We must all pretend to believe that race isn't there. The Washington Post quoted John McCain as saying, "He brought up the issue of race; I responded to it. I don't want that issue to be part of this campaign. I'm ready to move on. And I think we should move on."

He retreats behind the playground retort, "I didn't start it. He did!" But McCain's statement acknowledges that the issue exists. He refers to it as "that issue." He just doesn't want to be seen addressing it directly. However, he is more than willing to address it indirectly by insisting that his opponent has addressed it by simply acknowledging his own blackness. Very clever.

Race is an issue in this campaign. Whether or not Americans are willing to see a black man -- even a half-white one with no inherent ties to America's racist crimes -- occupy the highest office in the land is the issue that dare not speak its name: What do some Americans fear about a black man in the Oval Office? Do they fear he will seek revenge for historical crimes against blacks? Do they fear he will be too strong an advocate for black Americans? Do they feel he will give short shrift to white Americans? Do they fear that he will simply remind them of the bulk of this nation's history that they'd rather forget? Are racist impulses still strong enough that many simply fear or hate the idea of a black man with power over them? These are the unasked questions. To ask them would unleash America's demons, the snarling beasts we've locked in a cage in the basement, whose diminished, yet still menacing growls we pretend not to hear.

If race, its place in American history and the American present are all unwelcome topics, it only stands to reason that the people at whom the word "race" is most often focused -- Afro-Americans -- are equally objectionable. We are, after all, the reason that the caged beast exists. Our very skin is the source of all of that discomfort.

On July 29, the House of Representatives quietly passed a non-binding resolution apologizing to African Americans for the crimes of slavery and the Jim Crow laws that stood until 1965. It was the first time the federal government had apologized for those crimes of the distant and recent past. Oddly, it was not big news; no front-page status. Stories that appeared highlighted fears that an apology would bolster calls for reparations, that most discomfiting topic.

The New York Times recently reported that even doctors, the stalwarts of the "deny and defend" strategy, are learning that earnest apologies dilute the anger that fuels expensive lawsuits. The most maddening thing to the injured is the insistence that they were not wronged, when the facts state otherwise. When they know in their hearts and souls -- when they hear in the voices of their parents and grandparents -- the pain and humiliation, the results we all still live with, such denials gall. To deny the injury is to deny the wronged -- to deny their rights, their value, their very humanity. It's a re-perpetration of the original crime in schematic.

Until Americans realize that if we take pride in America's greatness, we must also take responsibility for her crimes, we will continue to lie to each other and to ourselves about what we see in black skin. We will continue to inwardly cringe at its associations and wish it, and therefore its wearers, away. We will continue our vain attempts to emotionally disappear 12 percent of our population and the vast majority of our history. And we will do so with all the grace and dignity of John McCain's Britney/Paris TV spot.
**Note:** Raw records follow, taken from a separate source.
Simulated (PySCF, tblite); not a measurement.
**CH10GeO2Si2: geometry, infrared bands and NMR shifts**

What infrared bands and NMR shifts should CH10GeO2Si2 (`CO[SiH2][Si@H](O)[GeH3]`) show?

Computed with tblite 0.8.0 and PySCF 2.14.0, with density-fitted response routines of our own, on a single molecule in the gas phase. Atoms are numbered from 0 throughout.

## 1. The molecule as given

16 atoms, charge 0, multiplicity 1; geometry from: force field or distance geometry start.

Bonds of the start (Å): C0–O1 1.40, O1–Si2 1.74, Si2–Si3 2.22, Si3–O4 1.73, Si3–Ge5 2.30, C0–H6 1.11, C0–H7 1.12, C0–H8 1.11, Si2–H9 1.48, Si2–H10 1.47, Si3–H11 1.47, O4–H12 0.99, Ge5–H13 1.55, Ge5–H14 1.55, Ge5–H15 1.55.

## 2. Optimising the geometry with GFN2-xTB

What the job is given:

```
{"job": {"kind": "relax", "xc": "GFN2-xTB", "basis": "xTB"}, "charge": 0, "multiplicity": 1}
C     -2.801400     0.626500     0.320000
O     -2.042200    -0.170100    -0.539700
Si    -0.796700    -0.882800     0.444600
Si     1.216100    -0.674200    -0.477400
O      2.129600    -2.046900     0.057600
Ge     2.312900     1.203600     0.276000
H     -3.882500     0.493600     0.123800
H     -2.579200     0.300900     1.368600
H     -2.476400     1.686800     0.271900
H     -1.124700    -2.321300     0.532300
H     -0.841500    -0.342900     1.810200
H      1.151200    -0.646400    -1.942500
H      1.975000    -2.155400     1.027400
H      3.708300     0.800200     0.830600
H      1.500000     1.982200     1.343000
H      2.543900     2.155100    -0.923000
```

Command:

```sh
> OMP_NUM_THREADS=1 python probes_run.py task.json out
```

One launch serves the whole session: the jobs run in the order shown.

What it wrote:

Leonce Gaiter is a journalist and novelist. This commentary originally appeared on Daily Kos.


What do some Americans fear about a black man in the Oval Office?

I think that you may have asked too narrow a question. The "some Americans" to whom you refer fear a black man in the oval office largely because they fear a black man, period. Doesn't matter whether he's in the oval office, in the cubicle next to them, in a house just down the street, or in the seat next to them on a city bus.

In my experience of being a white man talking to other white people, the source of the fear (and dislike; it's not always fear in the purest sense of that term) varies from person to person. Some of the sources are the same as spur hatred/distrust of any group that is "different" than the mainstream: blacks, Jews, Hindus, Muslims, atheists, transsexuals, and on and on. Other sources are specific to black people.

Some white people expect that the black people (not just men) they meet will be angry at white people; some of that group even thinks the anger is at least partially justified. A racist white male that was in one of my college classes always made a point of following up his statement that he didn't like blacks by adding, "but if I was black, I'd pick up a gun."

Some white people--like people of all colors and backgrounds--simply fear and distrust anything they don't know and/or understand. If they grew up in white enclaves and never really dealt with black people until they were grown up, black people seem frighteningly different.

Some white people fear the image they have of black people from television, movies, and newspapers, and we all know that this image is generally not good. I have known several people who lived in almost all white suburbs, saw news story after news story of blacks committing crimes in the central city, and refused to set foot in that city under the misconception that black criminals swarmed the streets at all times, looking for white victims. I knew some suburban white people who worked in the central city, but took public transportation (expresses that never stopped in city neighborhoods) to the corner where they worked, rushed into the building, stayed in at lunch, and reversed this path at the end of the day.

Some white people continue to believe that black people are subhuman--"not like us" when it comes to reason, emotional stability, etc. That was one of the central justifications for slavery, and it has not died out nearly as much as we like to think. Not long ago I came across a right wing blog comment that "someone" who had been assigned to an Obama security detailed reported that Obama "smelled." A variation on this is the belief that runs deep in some white people that a black person who has done well has only succeeded because of affirmative action or some similar advantage "just handed" to black people.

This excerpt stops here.